Get a helmet…

This morning I stumbled across a thread on Twitter wherein the poster bemoans their seeming inability to work, pay bills on time, eat three times a day, perform basic personal hygiene, clean their place, and take care of the lawn. “How does anyone get it all done,” they rage into the electronic void.

By the time I saw it, the post had garnered 26,000 likes and hundreds of replies of “Same girl” or “Uh, this is the world capitalism gave us.” Other replies were some variation of “I just live in filth,” “Nobody does that,” “They’re rich and hire help,” or “They have a significant other who does it.”

I’m sorry, but that whole line of logic sounds like raging bullshit to me. Not all of those things are the top priority on every day – sometimes the house is a little dusty or I pull a meal out of the freezer instead of making a full dinner. But taken on average doing all the things is pretty much just being a responsible adult.

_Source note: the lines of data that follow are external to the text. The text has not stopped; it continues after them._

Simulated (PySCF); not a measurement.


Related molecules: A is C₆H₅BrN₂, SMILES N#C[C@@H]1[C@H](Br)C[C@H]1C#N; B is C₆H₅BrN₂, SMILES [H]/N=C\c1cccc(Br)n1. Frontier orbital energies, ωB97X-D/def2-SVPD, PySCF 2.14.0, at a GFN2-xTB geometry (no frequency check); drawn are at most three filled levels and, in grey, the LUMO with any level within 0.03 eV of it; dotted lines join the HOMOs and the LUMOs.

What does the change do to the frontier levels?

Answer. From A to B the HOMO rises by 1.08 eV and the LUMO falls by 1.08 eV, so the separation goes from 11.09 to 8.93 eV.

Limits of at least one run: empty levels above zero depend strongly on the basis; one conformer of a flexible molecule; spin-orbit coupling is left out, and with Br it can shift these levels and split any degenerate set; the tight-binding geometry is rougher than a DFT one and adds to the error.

I’m sure someone will come screaming into the comments that my cis het white male conforming neuro-normative privilege is showing, but all I really read in that thread was a laundry list of excuses. There’s no staff here at Fortress Jeff. There’s no domestic help or significant other picking up the slack for whatever basic household task I don’t handle. Sure, I farm out some of the more specialized tasks (like fixing the well and cleaning the gutters), but I’m a one man show keeping up on the day-to-day essentials.

If anything, I suppose it’s my non-religious Protestant work ethic is showing – or maybe I just don’t expect to have others manage all my basic life functions for me. Then again, it could be a matter of trying not to take so many cues about how your life should look from Instagram and spend that time taking a damned shower or folding some laundry.

Life’s tough, kids. Get a helmet.

My lane…

One of the best parts of having been around for a while is that “my lane,” those areas of the workflow for which I exert some measure of control or influence, are reasonably well defined. Put another way, I know my boundaries within the organization or of the specific projects I’m assigned. I know what I can and can’t do – or rather what I’m supposed to do and those areas on which I am not supposed to tread. It helps me not dive into the deep end and fire off my opinion without first having that opinion grounded in fact.

It’s important to remember that your lane can change over time. It can narrow or grow wider based on the needs of the organization you serve or on the whims of those who lead it. Because of this, remembering who is empowered to change the size of your lane, also helps you avoid careening through the guardrail and finding yourself upside down in a ditch. 

It’s critical to remember this when someone who isn’t in legitimate position to shift the width of your lane tries to give you a nudge. The fact is, I don’t care if you are a butcher, baker, candlestick maker, doctor, lawyer, or indian chief, if you’re not one of the handful of people who are authorized to change the width of my lane. Despite all their efforts to the contrary, I’ll smile politely, give them and understanding look, and then carry on as if we’ve never had a conversation. 

I am an American bureaucrat. I have honed my craft over years. Who’d have thought that innate intransigence and a prickly sense of how things ought to be done would ever serve me so well.